As for the columns corresponding to the variables in \(\mathbf{z}_1\), that is, columns \(1\) to \(d\), each row takes the same form. Indeed row \(k\) is \([\mathbf{w}^{(k)}_1]^T\). So \(A_1\) can be written as

\[\begin{split} A_1 = \begin{pmatrix} (\mathbf{w}^{(1)}_1)^T\\ \vdots\\ (\mathbf{w}^{(K)}_1)^T \end{pmatrix} = \mathcal{W}_1 =: \mathbb{A}_{d,K}[\mathbf{w}_1]. \end{split}\]

In fact, we will not need \(A_1\) here, but we will need this calculation in a later section.

In the second step of the forward layer loop, we compute

\[\begin{align*} \mathbf{z}_3 &:= \bfg_2(\mathbf{z}_2) = \bgamma(\mathbf{z}_2)\\ A_2 &:= J_{\bfg_2}(\mathbf{z}_2) = J_{\bgamma}(\mathbf{z}_2). \end{align*}\]

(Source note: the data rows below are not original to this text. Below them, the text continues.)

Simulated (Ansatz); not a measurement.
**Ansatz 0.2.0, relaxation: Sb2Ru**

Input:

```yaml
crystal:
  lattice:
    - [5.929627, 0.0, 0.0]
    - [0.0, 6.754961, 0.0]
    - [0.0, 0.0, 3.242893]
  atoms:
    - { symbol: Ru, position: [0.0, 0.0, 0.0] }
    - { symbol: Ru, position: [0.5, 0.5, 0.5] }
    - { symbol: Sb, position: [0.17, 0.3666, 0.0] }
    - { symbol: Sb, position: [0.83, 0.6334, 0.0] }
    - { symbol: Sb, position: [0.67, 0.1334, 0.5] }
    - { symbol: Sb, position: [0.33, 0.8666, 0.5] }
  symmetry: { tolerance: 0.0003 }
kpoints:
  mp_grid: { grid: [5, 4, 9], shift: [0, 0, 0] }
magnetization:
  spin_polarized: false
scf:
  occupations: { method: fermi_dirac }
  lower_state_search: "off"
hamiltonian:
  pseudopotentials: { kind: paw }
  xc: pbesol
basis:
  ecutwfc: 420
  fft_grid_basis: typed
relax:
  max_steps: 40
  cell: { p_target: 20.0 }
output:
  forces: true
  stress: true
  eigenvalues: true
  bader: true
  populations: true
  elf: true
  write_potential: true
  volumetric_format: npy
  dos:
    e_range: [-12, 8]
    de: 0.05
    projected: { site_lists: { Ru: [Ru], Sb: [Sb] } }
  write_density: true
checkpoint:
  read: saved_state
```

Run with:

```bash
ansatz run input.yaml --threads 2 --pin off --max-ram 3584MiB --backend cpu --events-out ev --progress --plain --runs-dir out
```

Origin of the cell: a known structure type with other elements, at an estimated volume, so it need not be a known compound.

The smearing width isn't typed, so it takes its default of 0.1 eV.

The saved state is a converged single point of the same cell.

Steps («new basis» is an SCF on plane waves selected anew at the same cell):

So we need to compute the Jacobian of \(\bgamma\). We divide this – rather tedious, but ultimately straightforward – computation into several cases. When \(1 \leq i = j \leq K\),

\[\begin{align*} (A_2)_{ii} &= \frac{\partial}{\partial z_{2,i}} \left[ \gamma_i(\mathbf{z}_2) \right]\\ &= \frac{\partial}{\partial z_{2,i}} \left[ \frac{e^{z_{2,i}}}{\sum_{k=1}^{K} e^{z_{2,k}}} \right]\\ &= \frac{e^{z_{2,i}}\left(\sum_{k=1}^{K} e^{z_{2,k}}\right) - e^{z_{2,i}}\left(e^{z_{2,i}}\right)} {\left(\sum_{k=1}^{K} e^{z_{2,k}}\right)^2}\\ &= \gamma_i(\mathbf{z}_2) - \gamma_i(\mathbf{z}_2)^2 =:\mathbb{C}_{K}[\mathbf{z}_2]_{ii}, \end{align*}\]

by the quotient rule.

When \(1 \leq i, j \leq K\) with \(i \neq j\),

\[\begin{align*} (A_2)_{ij} &= \frac{\partial}{\partial z_{2,j}} \left[ \gamma_i(\mathbf{z}_2) \right]\\ &= \frac{\partial}{\partial z_{2,j}} \left[ \frac{e^{z_{2,i}}}{\sum_{k=1}^{K} e^{z_{2,k}}} \right]\\ &= \frac{- e^{z_{2,i}}\left(e^{z_{2,j}}\right)} {\left(\sum_{k=1}^{K} e^{z_{2,k}}\right)^2}\\ &= - \gamma_i(\mathbf{z}_2)\gamma_j(\mathbf{z}_2) =:\mathbb{C}_{K}[\mathbf{z}_2]_{ij}. \end{align*}\]

In matrix form,

\[ \mathbb{C}_{K}[\mathbf{z}_2] = \mathrm{diag}(\bgamma(\mathbf{z}_2)) - \bgamma(\mathbf{z}_2) \, \bgamma(\mathbf{z}_2)^T. \]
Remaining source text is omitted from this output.